As my siblings grow up and begin creating their first facebook profiles. I often find myself giving advice to them on creating their first profile and utilizing what security facebook offers. When reading the Chronicle I came across a subtitle, “ what if you really did think she was 17?” If this isn’t an attention getting headline, I don’t know what is.
Last week, the Texas Court of Criminal Appeals heard arguments in a case that could possibly change the way some sexual offenses are prosecuted in Texas. The current issue is whether a state statute pertaining to sexual assault of a child is unconstitutional because it does not require the state to prove a defendant’s culpable mental state. By mental state, I am referring to the defendant’s knowledge of whether or not he/she knew the alleged victim was a minor. Twenty four year old, Mark Fleming, began a relationship with what he believed was a twenty two year old girl named Kari Minesinger. The relationship began when Minesinger contacted Fleming in a text. Fleming checked her facebook and MySpace profiles which also stated that she was 22 years of age.

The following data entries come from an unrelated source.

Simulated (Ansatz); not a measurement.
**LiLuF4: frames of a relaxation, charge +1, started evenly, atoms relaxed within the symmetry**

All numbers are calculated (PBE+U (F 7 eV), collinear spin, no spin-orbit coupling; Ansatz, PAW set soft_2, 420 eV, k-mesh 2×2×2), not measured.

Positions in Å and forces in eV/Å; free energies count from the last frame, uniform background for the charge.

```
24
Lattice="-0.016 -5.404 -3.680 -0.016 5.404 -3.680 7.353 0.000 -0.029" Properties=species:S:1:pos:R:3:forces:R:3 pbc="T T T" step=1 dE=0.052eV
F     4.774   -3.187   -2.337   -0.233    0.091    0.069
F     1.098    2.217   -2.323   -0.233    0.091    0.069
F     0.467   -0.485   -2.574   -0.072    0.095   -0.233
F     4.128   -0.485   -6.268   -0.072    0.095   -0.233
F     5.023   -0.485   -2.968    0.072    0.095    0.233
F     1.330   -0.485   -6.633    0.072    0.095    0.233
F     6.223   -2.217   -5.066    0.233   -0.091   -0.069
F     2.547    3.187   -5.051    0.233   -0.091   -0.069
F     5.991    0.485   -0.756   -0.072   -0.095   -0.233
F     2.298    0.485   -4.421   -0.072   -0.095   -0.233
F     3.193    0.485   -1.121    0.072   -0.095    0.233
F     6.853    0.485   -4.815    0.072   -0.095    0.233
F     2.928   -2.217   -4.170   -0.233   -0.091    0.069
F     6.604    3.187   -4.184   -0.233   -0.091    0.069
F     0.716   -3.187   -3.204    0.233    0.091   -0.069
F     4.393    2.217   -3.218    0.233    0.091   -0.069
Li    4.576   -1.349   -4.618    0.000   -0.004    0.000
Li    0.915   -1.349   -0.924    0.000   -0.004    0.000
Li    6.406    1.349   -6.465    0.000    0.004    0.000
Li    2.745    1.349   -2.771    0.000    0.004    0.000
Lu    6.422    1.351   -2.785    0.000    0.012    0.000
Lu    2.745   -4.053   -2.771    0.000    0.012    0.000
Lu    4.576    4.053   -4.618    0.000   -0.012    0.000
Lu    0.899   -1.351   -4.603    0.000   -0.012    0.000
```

After a few dates, Fleming was arrested by surprise and charged with sexual assault of a minor. As it turns out, Kari Minesinger was only 14 years of age and denied in court that she had ever misled anyone. Needless to say, Fleming challenged the charges and argued he should be able to provide evidence that Minesinger deceived him. Cases such as this can ruin the name of a person. Sexual crimes are not looked upon lightly by society and with the benefits of social media sites being utilized in such a manner it’s dissapointing. Once registered as a sex offender, you may face a life of ridicule and discrimination as your name is stored online. Although I am a supporter of the sex offender registry, I feel as if some innocent people are not able to properly defend their case because they are immediately stigmatized.